Document toolboxDocument toolbox

Synapse IDs, GUIDs and URLs

A Synapse user should be able to publish a Synapse URL in a paper without fear of the URL breaking one day. This requirement implies that Synapse URLs must be both immutable and globally unique.

Currently, a Synapse URLs has the following form:

/<host>/<prefix>/<api_version>/<type>/<id>

For example:

https://staging-reposervice.elasticbeanstalk.com/repo/v1/dataset/12

In this example:

host=staging-reposervice.elasticbeanstalk.com
prefix=repo
api-version=v1
type=dataset
id=12

This URL would be globally unique and immutable if the host is globally unique (which it is) and the ID is both immutable and unique within the domain.  Currently our IDs are immutably and unique but only within a single database schema.  This is a side-effect of using a MySql issued IDs that are produced from a hidden database sequences. In other words, if we were to migrate the above dataset from one schema to another, we could not guarantee that the ID would not change because the ID might already be in use in the new schema. Therefore, our current URLs do not meet the immutability test.

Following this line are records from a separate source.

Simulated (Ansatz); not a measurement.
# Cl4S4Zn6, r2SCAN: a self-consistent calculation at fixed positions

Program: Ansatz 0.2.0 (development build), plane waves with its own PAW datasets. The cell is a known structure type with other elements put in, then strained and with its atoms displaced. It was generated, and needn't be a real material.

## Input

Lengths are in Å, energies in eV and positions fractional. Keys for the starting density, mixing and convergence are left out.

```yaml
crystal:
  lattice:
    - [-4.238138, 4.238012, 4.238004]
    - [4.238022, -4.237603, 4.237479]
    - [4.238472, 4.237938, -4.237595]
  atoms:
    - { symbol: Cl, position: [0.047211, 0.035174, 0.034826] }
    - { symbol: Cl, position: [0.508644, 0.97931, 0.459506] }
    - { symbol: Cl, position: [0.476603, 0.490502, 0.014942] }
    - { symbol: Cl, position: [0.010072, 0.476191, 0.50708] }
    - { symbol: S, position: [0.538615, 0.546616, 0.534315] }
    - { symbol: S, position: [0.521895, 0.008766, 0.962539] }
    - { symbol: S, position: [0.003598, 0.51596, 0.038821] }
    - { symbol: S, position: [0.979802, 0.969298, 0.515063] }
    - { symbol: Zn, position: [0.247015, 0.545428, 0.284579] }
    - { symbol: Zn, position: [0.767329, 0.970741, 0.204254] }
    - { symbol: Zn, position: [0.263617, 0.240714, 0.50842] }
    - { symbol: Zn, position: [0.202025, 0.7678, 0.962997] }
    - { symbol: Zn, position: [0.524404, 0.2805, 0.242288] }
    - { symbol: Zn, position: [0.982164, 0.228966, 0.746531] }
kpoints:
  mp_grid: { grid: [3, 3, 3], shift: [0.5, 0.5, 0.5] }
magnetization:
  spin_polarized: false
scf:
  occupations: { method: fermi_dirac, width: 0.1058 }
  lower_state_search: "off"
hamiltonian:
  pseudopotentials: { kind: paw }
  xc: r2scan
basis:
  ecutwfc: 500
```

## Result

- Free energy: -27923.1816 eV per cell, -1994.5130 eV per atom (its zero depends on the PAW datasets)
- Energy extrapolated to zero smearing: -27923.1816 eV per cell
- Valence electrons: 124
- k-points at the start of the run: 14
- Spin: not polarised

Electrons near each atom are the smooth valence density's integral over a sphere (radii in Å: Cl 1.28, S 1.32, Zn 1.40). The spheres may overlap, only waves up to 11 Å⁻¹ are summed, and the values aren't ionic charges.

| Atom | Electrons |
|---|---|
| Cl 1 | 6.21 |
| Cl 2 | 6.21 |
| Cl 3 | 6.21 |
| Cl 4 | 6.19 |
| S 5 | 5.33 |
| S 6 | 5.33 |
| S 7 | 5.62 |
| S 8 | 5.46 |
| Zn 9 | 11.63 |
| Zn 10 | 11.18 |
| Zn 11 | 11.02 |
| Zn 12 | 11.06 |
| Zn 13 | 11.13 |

To resolve this issue we need a way to issue IDs that are unique within our domain. There are at least two basic ways to achieve this:

  1. Use a true GUID for the ID
  2. Use a dedicated service for issuing IDs to all instance of Synapse within the domain. The service would need to guarantee to never issue the same ID twice in a distributed environment.

The problem with the first option is real GUIDs are very long and unwieldy strings. In addition we would still need a smaller, numeric ID for primary keys, foreign keys, joins and filters to meet database performance requirements. Comparing long strings is just too computationally expensive for the most basic database operations.

The problem with the second option is that we would need to maintain a separate ID generating service. However, this option means the IDs do not need to be globally unique.  They only need to be unique within the Sage Bionetworks domain.  This is easy to achieve if the ID generating service never issues the same ID twice.  These IDs can also be numeric so they can also be used as the Entity primary key.  This option would require the smallest change to the repository service.

The ID generating service could be as simple as an independent and dedicated MySql database that issues IDs from a sequence to all instance of Synapse.  On the back-end we can even keep using Longs for Entity IDs until we get close to 9,223,372,036,854,775,807 entities (Long.MAX).

While initially this would mean we have a single point of failure, we can always add a more complex an robust ID generating system in the future.